The star athlete, the one with no flaws or defects, the one who never loses, is going to take the fall for you. He’s going to take the penalty. As often as you and I get into trouble, we should be thrown out entirely, but Jesus is going to take that instead. The athlete analogy only goes so far here. It isn’t having to sit on the bench for the rest of the game. It’s being cast out to where you are utterly and completely alone with no one to comfort you.

The perfect man dying for you, and not just the perfect man, but God himself, dying for you. He heals your brokenness, not by ignoring it or saying it doesn’t matter. Instead he trades it. His perfection for your brokenness. Everything the Father saw in his Son is yours now.

There’s no reason anyone would do this. Certainly no athlete would make such an exchange. The little leaguer suddenly has the career stats of the major league all star and the former all star is a nobody, ignored and forgotten. Jesus shows how far short we are, but, in doing so, shows what it means for him to take on our sin. He shows us how far down he has to fall in order to lift us up. There is no other explanation for this than love, his love for people who do little more than make a mess of everything he has done. He chooses to save us anyway. He chooses to give up everything anyway in order to heal us, in order to save us, in order for us to be the people he made us to be.
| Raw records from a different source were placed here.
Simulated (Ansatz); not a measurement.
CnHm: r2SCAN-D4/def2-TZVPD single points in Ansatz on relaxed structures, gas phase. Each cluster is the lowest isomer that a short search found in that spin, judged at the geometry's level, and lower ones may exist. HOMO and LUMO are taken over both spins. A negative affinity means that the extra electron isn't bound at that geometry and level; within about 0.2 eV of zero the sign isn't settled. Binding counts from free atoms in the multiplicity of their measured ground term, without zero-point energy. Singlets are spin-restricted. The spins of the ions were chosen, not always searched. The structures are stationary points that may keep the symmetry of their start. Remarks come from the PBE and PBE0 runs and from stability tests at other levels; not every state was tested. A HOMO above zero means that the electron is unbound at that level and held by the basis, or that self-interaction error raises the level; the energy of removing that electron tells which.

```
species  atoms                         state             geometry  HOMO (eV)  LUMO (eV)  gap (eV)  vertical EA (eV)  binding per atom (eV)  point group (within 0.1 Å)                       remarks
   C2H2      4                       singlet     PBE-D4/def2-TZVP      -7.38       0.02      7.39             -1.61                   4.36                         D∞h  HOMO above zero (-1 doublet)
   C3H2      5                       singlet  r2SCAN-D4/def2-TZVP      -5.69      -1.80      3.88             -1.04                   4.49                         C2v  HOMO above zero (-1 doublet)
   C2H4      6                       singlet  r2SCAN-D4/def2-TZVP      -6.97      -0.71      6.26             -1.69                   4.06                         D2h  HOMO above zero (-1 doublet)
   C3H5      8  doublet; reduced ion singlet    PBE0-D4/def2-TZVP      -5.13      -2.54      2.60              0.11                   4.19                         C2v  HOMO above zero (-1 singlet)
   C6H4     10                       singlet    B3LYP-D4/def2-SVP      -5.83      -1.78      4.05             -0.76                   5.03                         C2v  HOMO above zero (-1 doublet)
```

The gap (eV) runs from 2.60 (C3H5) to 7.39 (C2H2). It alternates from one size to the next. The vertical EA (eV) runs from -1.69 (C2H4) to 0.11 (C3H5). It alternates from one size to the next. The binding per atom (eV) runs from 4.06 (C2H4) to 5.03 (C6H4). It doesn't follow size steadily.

The season of Lent begins this upcoming week and we’ll meditate on that final journey more. We’ll see his last days and last hours with the disciples before his death. We’ll reflect more on just what it means for him to die for us. But then we’ll also see him rise again. We’ll see his righteousness on display once more.

If you go to the store, you can usually buy a jersey with your favorite athlete’s name and number on it, hockey, football, baseball, just about any sport that does something like that, you can find their jersey somewhere. It’s a way to show off who your favorites are. But, they aren’t real. No one’s likely to mistake you for a major league pitcher, an NFL linebacker, an NBA point guard. In Christ, in his death and resurrection, in making this exchange with us, something wonderful happens. As St. Paul says, when we are baptized into Christ, we put on Christ. The white robes that Jesus reveals here on the mountaintop become yours. The all star gives you his own jersey and your Heavenly Father treats it like the real thing. He looks at you, and all he sees is Jesus, his perfect righteousness covering all of your sins.

This Lenten season, consider the gift you’ve been given and what had to happen for you to receive it.